The Sarbanes-Oxley Act of 2002 (SOX) is a securities law that Congress passed in response to the high profile Enron and Worldcom financial scandals. It was implemented to protect stockholders and the general public from accounting errors and fraudulent practices in the financial world. The Sarbanes-Oxley Act is not a set a business practices, but rather rules dictating how and when financial records must be kept, as well as regulations on the professional behavior of executives and upper management. This law is enforced by the Securities and Exchange Commission (SEC). Punishments for non-compliance include heavy fines, imprisonment, or both.

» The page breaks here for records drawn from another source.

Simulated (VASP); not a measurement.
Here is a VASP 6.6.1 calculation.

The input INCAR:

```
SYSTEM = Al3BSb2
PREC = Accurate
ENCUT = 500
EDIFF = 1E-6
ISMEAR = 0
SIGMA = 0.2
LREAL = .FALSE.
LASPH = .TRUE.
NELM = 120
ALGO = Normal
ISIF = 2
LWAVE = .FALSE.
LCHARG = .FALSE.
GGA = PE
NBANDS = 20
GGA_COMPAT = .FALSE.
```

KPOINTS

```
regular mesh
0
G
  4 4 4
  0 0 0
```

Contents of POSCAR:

What Is Required By the Sarbanes-Oxley Act?
The Sarbanes-Oxley Act requires businesses to:
- Certify financial reports by chief executive officers (CEOs) and chief financial officers (CFOs)
- Ban personal loans to any executive officers and directors
- Accelerate reporting on securities trades by insiders and people with secret knowledge
- Ban insider trades during pension fund blackout periods
- Make a public disclosure of CEO and CFO compensation and profits
- Keep business records, including electronic records and electronic messages, for at least five years
- Demand auditor independence
- Ban auditors working on any non-audit materials and pre-certifying any audits
- Show annual independent audit reports on the reliability of how financial records are made and maintained
Can a Lawyer Help Me With the Sarbanes-Oxley Act?
The Sarbanes-Oxley Act is the most significant change to federal securities laws since the 1930s, and it includes very harsh penalties for non-compliance. Some of the rules under the act may require large modifications within your company, or even a complete overhaul of how your financial records are kept and maintained. A securities lawyer can explain the Sarbanes-Oxley Act to you, and help ensure that your company is in compliance with it.